Homework 7: Regression Trees
Introduction
In this homework you will practice fitting regression trees and and using model tuning to select models.
Learning goals
In this assignment, you will…
- Fit and interpret regression trees
- Use grid-based techniques to choose tuning parameters
Getting Started
You are free to use whatever version control strategy you like.
Teams & Rules
You can find your team for this assignment on Canvas in the People section. The group set is called HW7. Your group will consist of 2-3 people and has been randomly generated. The GitHub assignment can be found here. Rules:
- You are all responsible for understanding the work that your team turns in.
- All team members must make roughly equal contributions to the homework.
- Any work completed by a team member must be committed and pushed to GitHub by that person.

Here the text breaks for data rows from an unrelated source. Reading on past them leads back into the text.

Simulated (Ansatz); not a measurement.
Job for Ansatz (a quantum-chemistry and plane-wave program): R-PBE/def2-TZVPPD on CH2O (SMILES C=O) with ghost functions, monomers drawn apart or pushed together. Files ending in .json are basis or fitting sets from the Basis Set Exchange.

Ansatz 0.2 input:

Dataset: Communities and Crime
For this homework, we’ll return to the Communities and Crime data set from the UCI Machine Learning repository. From the abstract:
“Communities in the US. Data combines socio-economic data from the ’90 Census, law enforcement data from the 1990 Law Enforcement Management and Admin Stats survey, and crime data from the 1995 FBI UCR.”
More details can be found here. Our goal will be to predict the number of crimes per capita, stored in the column called ViolentCrimesPerPop
.
Cleaning and Preprocessing
Exercise 1
Load the data set CommViolPredUnnormalizedDataCleaned.csv
and clean it. Hint: review Exercises 1-4 of your previous homework.
Exercise 2
Split the data into a training and test set using an 80-20 split. Use the seed 427.
Exercise 3
Generate a recipe that can be used with a regression tree.
Baseline Model
Before we start building fancy models, it’s helpful to understand our data and to have a simple baseline for comparison.
Exercise 4
What was the best model from your last homework? Write out the model below in a neat format. What was it’s RMSE and \(R^2\)?
Ideally we’d like any model we create to make better predictions that this baseline model. Hopefully, we can do better than this model using a regression tree.
Exercise 5
Before you fit any trees, do you think a decision tree will have better performance than the baseline model? Describe the differences between linear models and decision trees including the advantages and disadvantages of each.
Regression Trees
Exercise 6
Find a good Regression Tree to model the data. Use a grid search and cross-validation to find a good complexity parameter.
Exercise 7
Fit your tree on the entire training set and use the rpart
functions from class to display it.
Exercise 8
Based on your tree, which variable do you think is most important for determining the number of Violent Crimes Per Capita?.
Exercise 9
How many different predictions are possible from your regression tree model? Why? How does this compare with the baseline model you selected in Exercise 4.
Final Evaluation
Exercise 9
Compute the root mean squared error for your regression tree model applied to the test set.
Exercise 10
How does the test error compare to the baseline model? Which model has better performance? Compare the interpretability of each model.
Exercise 11
Look at the documentation for decision_tree
by typing ?decision_tree
in your console. Notice that there are two other tuning parameters, tree_depth
(defaults to 30) and min_n
(defaults to 2). Use an irregular grid with at least 100 points and cross-validation to find an optimal combination of your three tuning parameters. Why do you think we want to use an irregular grid, rather than a regular grid here?
Exercise 12
Fit the resulting model to the full training data and estimate it’s performance on the test set.
Exercise 13 (Practice interview question)
Describe how tree_depth
and min_n
should impact the flexibility and bias-variance trade off of the resulting tree.